Chapter 7
Best Practice #6
Focus on Descriptive Analytics for Data Literacy

“Over 85% of Data Analytics in the Industry is Descriptive Analytics.”

Gartner

As discussed in the preceding sections, businesses today originate and capture enormous amounts of data. But many companies struggle to become a data-driven enterprise. Research published in Harvard Business Review found that companies are failing in their efforts to become data-driven and the percentage of firms identifying themselves as being data-driven has declined in each of the past three years – from 37.1% in 2017 to 32.4% in 2018 to 31.0% in 2019 [Bean and Davenport, 2019]. Some alarming results from the research are:

72% of survey participants report that they have yet to forge a data culture
69% report that they have not created a data-driven organization
53% state that they are not yet treating data as a business asset
52% admit that they are not competing on data and analytics.

One of the main reasons that prevent companies from becoming data-driven is the lack of data literacy, which is the ability to understand and communicate data and insights. In fact, according to Gartner, data literacy is the second key reason that is preventing companies to become data-driven and by 2020, 50% of organizations will lack sufficient AI and data literacy skills to achieve business value [Gartner, 2019]. The key findings of Gartner’s CDO research are below.

So, how can data literacy be inculcated in the business enterprise? While there are many strategies to drive data literacy and one key strategy is leveraging the execution of descriptive analytics. But what exactly is descriptive analytics in the context of data literacy? Descriptive analytics is interpreting historical data to better understand past business performance. In simple words, descriptive analytics answers the question, “what happened?” using historical business data. Examples include, what were our sales last quarter? Who are the top five vendors based on dollar spend? Which product had the most defects? Questions like these form the foundation for the entire analytics strategy as these types of basic questions and the associated key performance indicators (KPIs) form the basis of enterprise business performance.

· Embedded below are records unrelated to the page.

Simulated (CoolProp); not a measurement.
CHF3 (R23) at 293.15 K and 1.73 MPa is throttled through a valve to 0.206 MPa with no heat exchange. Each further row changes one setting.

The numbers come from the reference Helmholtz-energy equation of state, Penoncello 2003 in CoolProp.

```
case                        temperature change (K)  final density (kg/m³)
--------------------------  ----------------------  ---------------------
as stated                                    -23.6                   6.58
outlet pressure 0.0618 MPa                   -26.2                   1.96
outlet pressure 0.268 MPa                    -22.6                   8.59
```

Descriptive analytics is the most common of the three types of analytics in business: the other two being predictive and prescriptive analytics. According to business analytics experts, Piyanka Jain and Puneet Sharma, 80% of the analytics reports used in enterprises are descriptive in nature [Jain and Sharma, 2014]. According to Gartner, just 13% of organizations are using predictive, and 3% are using prescriptive reports; just 16% of the reports are on advanced analytics; a combination of predictive and prescriptive analytics [Williamson, 2015].

A holistic analytics solution should address the insight needs of analysts, managers, and executives.

Descriptive analytics is technically realized with dashboards and reports using the MAD (Monitor-Analyze-Detail) framework, which is explained below.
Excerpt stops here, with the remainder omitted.